I came up with this idea experimenting with alternative ways to create a ring modulator using bridge rectifiers.
The result is a combination of octave up and ring modulator. Ive tried it on breadboard and pleased with the result:
Heres the schematic (the circuit simulator didnt have an optocoupler so I made a mockup one using an led and current controlled current source, the real circuit used a 4n35 but I dont think it would be difficult to accomodate other types)
Interesting. Have you bread boarded this yet?
Yes, it has a distinctive sound, I think the nonlinearity in the optocoupler adds to the distinctive sound. I will try to post a recording of it tomorrow. Can we upload audio files on this site or to I need to put it on youtube or similar?
You can put it on YouTube and it will be linkable in the forum.
Or you can use Soundcloud.
I would like to give this a try! The 4N35 has three pins for the phototransistor output, which two pins did you use?
Collector and Emitter, TBH Im not quite sure why the base connection is available
1= LED (Anode/+) □---------□ 6=Base
3= not used______□---------□4=Emitter
Re: Bridge Rect:
The bridge rectifier doesnt have to be anything specific
4 1n4148 diodes should work also.
I used a 4N35 model for LTSpice from http://bordodynov.ltwiki.org/ .
The output’s no good though:
I tried one other optocoupler model from a different source but couldn’t get anything good out of that either.
The optocoupler transistor was wired as an emitter follower and I used a 56K resistor from emitter to ground, I think some sort of buffer might be needed at the output.
Apologies for the ambigious schematic. I did have access to LT spice but now our PC is in my daughters room. Now I do most things on my tablet.
I replaced the optocoupler with an LED and found the current was < 700 µA, not enough to light it up much. So the lack of anything from the optocoupler isn’t surprising.
I changed the 8.2k resistor to 1k and now I do get a good output:
Interesting circuit. I think you need a different description, though. Since there’s nothing like four quadrant multiplication going on, “ring modulator” is probably not the term to use.
“weird modulator” perhaps?
“The @Gasboss775 Distinction?”
“The Robertson Ruminator?”
Agreed, but subjectively it sounds a bit like the ring modulation of one signal by another.
I have updated the schematic to (hopefully) show clearly what I did:
A short video demonstrating the sound of the effect. Input one is from a 3340 VCO, the second input is from my signal generator. Be kind this is my first ever youtube video!
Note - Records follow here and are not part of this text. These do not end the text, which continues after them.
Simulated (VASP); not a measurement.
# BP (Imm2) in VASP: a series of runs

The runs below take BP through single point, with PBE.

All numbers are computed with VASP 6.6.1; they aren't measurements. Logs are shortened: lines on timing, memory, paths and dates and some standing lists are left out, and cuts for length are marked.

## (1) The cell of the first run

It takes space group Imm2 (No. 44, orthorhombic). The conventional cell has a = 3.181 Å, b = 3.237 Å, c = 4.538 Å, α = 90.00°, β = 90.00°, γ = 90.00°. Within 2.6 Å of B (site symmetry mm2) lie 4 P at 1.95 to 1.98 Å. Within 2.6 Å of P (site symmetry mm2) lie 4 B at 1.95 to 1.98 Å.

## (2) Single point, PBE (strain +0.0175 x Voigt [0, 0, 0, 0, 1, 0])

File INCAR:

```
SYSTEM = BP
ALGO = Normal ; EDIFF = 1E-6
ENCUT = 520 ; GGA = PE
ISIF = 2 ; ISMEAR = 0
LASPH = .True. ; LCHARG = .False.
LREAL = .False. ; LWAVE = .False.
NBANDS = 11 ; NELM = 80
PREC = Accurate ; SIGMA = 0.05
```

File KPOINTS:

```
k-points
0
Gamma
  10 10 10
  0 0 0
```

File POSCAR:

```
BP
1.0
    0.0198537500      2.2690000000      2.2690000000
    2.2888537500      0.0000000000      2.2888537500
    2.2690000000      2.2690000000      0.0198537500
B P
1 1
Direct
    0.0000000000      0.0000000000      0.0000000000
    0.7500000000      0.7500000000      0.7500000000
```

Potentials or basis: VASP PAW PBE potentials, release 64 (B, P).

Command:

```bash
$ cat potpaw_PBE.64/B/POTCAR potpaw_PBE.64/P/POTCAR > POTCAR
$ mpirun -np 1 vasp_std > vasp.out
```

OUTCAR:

Here, I find a good use for a David Haillant Euro Stripboard PCB v1.3 (from Synth Cube), a blank 4hp panel, and some spare parts. Great work, loverly sound!
(cross-posted on Youtube to pump “the algorithm”).
Thanks BigHaitch, let me know how it goes.
Wonderful sound, great first video!
Some say it takes a village but you an I know it just takes a fine Scottish accent.
Crack on brother!
Playing some more with my simulation I find you can indeed get outputs resembling what you’d expect from a ring modulator, at least if you look at the LED current:
But with the 4N35 model I’m using the optocoupler output distorts that a lot:
I’d guess there are other optocouplers that could produce voltages more similar to the LED currents. Not that there’s anything objectively bad about this distortion, you might like the effect.
This was using a higher frequency square wave and a lower frequency sine of the same amplitude. The resemblance to a ring modulator output might go away if using different waveforms, or if the square wave amplitude is smaller than the sine’s — here’s the LED current for the latter case:
Barton has a full wave rectifier module, I’ve built one. I’ll have to look at what happens with a square and sine mix on the input.
Ignoring, for now the input mixer and the optocoupler my circuit is basically a fullwave rectifier with voltage input and current output:
R2 and the differential amplifier convert the current output to a voltage output.
Yielding this result:
In the case of my circuit 2 waveforms are added toghether then sent to the fullwave rectifier/V to I converter. Im not good enough at the math to say whether or not doing this yields the same result as a ringmodulator. The optocoupler functions to convert current output from the rectifier to voltage output but in a very non linear way!